Howard Park is proudly LEEDv4-certified. But what does that mean? Buildings have a substantial impact on the health and well-being of people and the planet. Buildings use resources, generate waste and are costly to maintain and operate. Green building is the practice of designing, constructing and operating buildings to maximize occupant health and productivity, use fewer resources, reduce waste and negative environmental impacts, and decrease life cycle costs.

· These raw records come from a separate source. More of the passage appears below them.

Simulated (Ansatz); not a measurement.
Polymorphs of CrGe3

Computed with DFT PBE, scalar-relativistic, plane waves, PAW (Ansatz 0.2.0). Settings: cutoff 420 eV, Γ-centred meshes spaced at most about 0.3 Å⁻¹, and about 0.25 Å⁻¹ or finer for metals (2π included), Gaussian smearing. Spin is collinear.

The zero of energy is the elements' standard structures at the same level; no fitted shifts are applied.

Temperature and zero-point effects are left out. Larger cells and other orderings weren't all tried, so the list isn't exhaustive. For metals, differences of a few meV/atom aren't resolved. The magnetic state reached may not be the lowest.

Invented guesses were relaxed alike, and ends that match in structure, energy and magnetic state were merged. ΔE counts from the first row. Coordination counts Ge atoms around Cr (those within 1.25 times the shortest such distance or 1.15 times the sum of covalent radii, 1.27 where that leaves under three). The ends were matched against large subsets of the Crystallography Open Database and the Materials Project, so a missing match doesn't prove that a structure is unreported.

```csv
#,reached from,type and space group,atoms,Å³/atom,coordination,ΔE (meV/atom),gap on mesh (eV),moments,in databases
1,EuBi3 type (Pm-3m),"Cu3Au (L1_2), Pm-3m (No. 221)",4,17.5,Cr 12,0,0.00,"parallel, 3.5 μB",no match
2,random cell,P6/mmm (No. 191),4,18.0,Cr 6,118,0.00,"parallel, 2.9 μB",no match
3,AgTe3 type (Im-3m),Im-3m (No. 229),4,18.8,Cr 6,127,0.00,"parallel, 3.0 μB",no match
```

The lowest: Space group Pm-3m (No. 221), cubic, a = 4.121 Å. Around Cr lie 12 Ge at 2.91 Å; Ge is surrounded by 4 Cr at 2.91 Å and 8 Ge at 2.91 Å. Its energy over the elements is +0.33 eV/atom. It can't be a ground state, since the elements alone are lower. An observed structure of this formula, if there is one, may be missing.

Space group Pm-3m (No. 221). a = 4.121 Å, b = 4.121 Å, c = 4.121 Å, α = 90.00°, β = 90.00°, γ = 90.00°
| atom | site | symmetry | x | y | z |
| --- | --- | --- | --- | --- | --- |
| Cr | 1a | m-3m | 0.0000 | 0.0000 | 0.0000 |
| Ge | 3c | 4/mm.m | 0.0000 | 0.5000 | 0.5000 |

LEED (Leadership in Energy and Environmental Design) is the most widely used green building rating system in the world. Available for virtually all building project types, from new construction to interior fit-outs and operation & maintenance, LEED provides a framework that project teams can apply to create healthy, highly efficient, and cost-saving green buildings. LEED certification is a globally recognized symbol of sustainability achievement. From sustainable and local materials to high efficient technology, Howard Park is designed to be sustainable and overall less expensive to operate.


In centuries past, the area that is now Howard Park was part of an extensive floodplain that flanked the  St. Joseph River.  These floodplains were abundant with life, and they provided the ecological function of absorbing and retaining water from heavy rains.  As St. Joseph County was developed, most of the floodplains, like Howard Park, were filled in and destroyed, thus rendering the areas near the river more vulnerable to flooding.

Bioswales are engineered depressions in the ground with sloped sides, which are designed to collect, retain, and filter stormwater.  The bioswales at Howard Park are intended to help collect water from surfaces like sidewalks and parking lots while also providing flood protection to the park and surrounding areas.  Contained within the bioswales are deep-rooted plants that are all native to St. Joseph County.  In addition to aiding with the management of stormwater, these native plants are providing other ecological services.  Some supply nectar for insect pollinators.   All of them are larval food sources for various native insects, and their seed provides food for birds in the fall and winter when other food is scarce.  As a bonus, they are also a beautiful part of the natural heritage of South Bend!

The Howard Park bioswales provide year-round interest, and the flora and fauna change with each passing week, so be sure to stop back frequently throughout the year.